I have a question concerning best-practices for indexing in SQL Server (or any RDBMS for that matter). Take the following table:
ProfileID int
Text nvarchar(50)
ProfileID
is joined to a Profile
table. For each profile, each Text
must be unique. Therefore I put a Primary cover key on both columns. Fine.
However, I also want to be able to query the above table by ProfileID
. So I also put an index on ProfileID
too.
This means I have an overlapping index. I don't know if this is a total waste since there is a cover index already, or if it's correct since the cover index would be a hash of the two columns (or am I misunderstanding cover indexes)?
Edit:
I created the index in the order (ProfileID, Text)
. What if, for argument's sake, there were 3 columns A, B, and C, that had a cover index over all 3. Would it only benefit if we queried against "A" or "A, B, and C", but not "B", or "C", or "B and C"?

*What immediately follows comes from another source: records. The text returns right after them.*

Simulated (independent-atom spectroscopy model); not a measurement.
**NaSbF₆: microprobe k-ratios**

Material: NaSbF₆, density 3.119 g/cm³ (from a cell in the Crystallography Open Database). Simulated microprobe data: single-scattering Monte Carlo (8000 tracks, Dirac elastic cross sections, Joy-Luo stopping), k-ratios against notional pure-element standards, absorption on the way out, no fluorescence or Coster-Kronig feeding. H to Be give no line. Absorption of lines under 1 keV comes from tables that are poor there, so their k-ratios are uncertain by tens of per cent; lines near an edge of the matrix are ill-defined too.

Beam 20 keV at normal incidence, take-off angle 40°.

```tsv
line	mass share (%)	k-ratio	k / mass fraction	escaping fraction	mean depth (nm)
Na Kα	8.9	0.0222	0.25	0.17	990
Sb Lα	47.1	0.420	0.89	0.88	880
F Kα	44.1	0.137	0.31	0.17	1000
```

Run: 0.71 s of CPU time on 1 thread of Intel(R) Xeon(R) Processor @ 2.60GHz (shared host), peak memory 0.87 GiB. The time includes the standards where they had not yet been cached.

An index on (ProfileID, Text)
(in this order) is an index on ProfileID
as well.
You may still want to create an additional index on ProfileID
only, if you want greater SELECT
performance on queries that do not involve Text
.
However, this has two drawbacks:
Maintaining two indexes requires more resources and performance of DML
queries (INSERT
, UPDATE
, DELETE
) may suffer
If you mix queries of the two types, both indexes will occupy the cache and there can be more cache misses than with a single index.
It is not a problem if your table is small enough to fit into the cache along with both indexes.
The cover index would be a hash of the two columns (or am I misunderstanding cover indexes)?
A truly covering index would be created this way:
CREATE INDEX ix_mytable_profile__text ON mytable (ProfileID) INCLUDE (Text)
This way, Text
would only be stored in leaf-level nodes of the index.
However, since you need a UNIQUE
index, both columns need to be parts of the key. The nodes are sorted lexicographically on ProfileID
then Text
.
I created the index in the order (ProfileID, Text). What if, for argument's sake, there were 3 columns A, B, and C, that had a cover index over all 3. Would it only benefit if we queried against "A" or "A, B, and C", but not "B", or "C", or "B and C"?
CREATE INDEX ix_mytable_a_b_c ON mytable (a, b, c)
SELECT a, b, с
FROM mytable
WHERE a = 1
-- Index lookup, no table lookup. a is leading
SELECT a, b, с
FROM mytable
WHERE a = 1
AND b = 1
-- Index lookup, no table lookup. (a, b) are leading.
SELECT a, b, с
FROM mytable
WHERE b = 1
-- Index full scan (`b` is not leading), no table lookup
SELECT a, b, с
FROM mytable
WHERE c = 1
-- Index full scan (`c` is not leading), no table lookup
SELECT a, b, с, d
FROM mytable
WHERE a = 1
-- Index lookup, table tookup (d is not a part of the index).
SELECT a, b, с, d
FROM mytable
WHERE b = 1
-- Table full scan (there is no point in using index at all, neither for lookup nor for covering).